BMW 4 Series
There's a slightly unexpected air of the commemorative around the latest BMW 4 Series. Back when even Ford, Peugeot and Vauxhall were offering their humdrum hatches with a folding roof, you wouldn’t have thought the market for an everyday convertible could ever dry up.
But here we are in 2024, with scant few options outside the supercar and top-drawer sports car segments for adjusting your mullet on the move. The Lexus LC? Dead. Audi A5? Gone. TT? See ya. Hell, even the Volkswagen T-Roc Cabriolet is for the chop in the coming months, and there’s a good while to wait until the Mini Convertible returns. No word yet on a reborn Vauxhall Cascada.

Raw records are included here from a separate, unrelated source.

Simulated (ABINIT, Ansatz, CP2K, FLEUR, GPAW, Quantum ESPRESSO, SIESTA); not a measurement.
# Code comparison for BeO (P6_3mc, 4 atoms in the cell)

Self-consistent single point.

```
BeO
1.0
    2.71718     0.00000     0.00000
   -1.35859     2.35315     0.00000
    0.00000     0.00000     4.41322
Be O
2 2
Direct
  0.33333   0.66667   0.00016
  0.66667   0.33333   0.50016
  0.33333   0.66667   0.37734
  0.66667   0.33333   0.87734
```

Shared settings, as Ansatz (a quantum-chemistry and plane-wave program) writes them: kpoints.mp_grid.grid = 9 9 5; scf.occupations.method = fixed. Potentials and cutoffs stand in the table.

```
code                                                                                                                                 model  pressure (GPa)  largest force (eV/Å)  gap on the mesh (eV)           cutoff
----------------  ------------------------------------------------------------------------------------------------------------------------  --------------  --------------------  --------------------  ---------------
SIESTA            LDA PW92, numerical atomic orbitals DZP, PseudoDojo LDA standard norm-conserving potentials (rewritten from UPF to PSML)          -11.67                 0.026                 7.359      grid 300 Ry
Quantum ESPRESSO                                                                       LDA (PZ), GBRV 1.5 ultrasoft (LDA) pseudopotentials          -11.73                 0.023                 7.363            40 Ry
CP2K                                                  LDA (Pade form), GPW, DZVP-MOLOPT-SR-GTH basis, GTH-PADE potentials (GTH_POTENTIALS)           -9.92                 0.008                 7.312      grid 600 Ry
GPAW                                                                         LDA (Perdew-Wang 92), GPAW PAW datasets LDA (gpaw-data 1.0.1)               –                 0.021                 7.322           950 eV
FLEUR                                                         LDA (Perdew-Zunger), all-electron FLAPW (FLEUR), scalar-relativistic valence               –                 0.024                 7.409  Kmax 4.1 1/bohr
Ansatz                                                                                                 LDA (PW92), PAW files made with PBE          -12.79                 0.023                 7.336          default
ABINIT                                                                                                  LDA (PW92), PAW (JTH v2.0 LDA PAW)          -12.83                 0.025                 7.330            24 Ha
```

Were it not for the new Ford Mustang, Mercedes-Benz CLE and this freshened-up BMW 4 Series, you’d be pretty much stuck for an everyday, drop-top four-seater south of £70,000.
And even within this niche, consolidation conspires to quash variety. The 4 Series is no longer available with a diesel engine, and petrol options are now limited to the rear-driven 420i with 184bhp, or the 369bhp, four-wheel-drive M440i we’ve driven here. You can, though, still have both as a coupé, a cabrio or in four-door Gran Coupé form.
The car is, of course, the lower, wider-striding, meaner-looking alter ego of the 3 Series - with stiffened, extra-tantalising handling poise and an air of exclusivity about its two-door cabin, the combination of which has been the BMW coupé calling card since the early 1970s.
And rather than any recent forerunner coupé, it’s a 1970s antecedent of the 4 Series that BMW’s designers were referring to with the new car’s oh-so-contentious, upright and in-your-face radiator grille: the Wilhelm Hofmeister-penned E9-generation 3.0 CSi. Read on to find out if the new range-topping M440i xDrive can do justice, on the road and against the timing gear, to such a celebrated ancestor.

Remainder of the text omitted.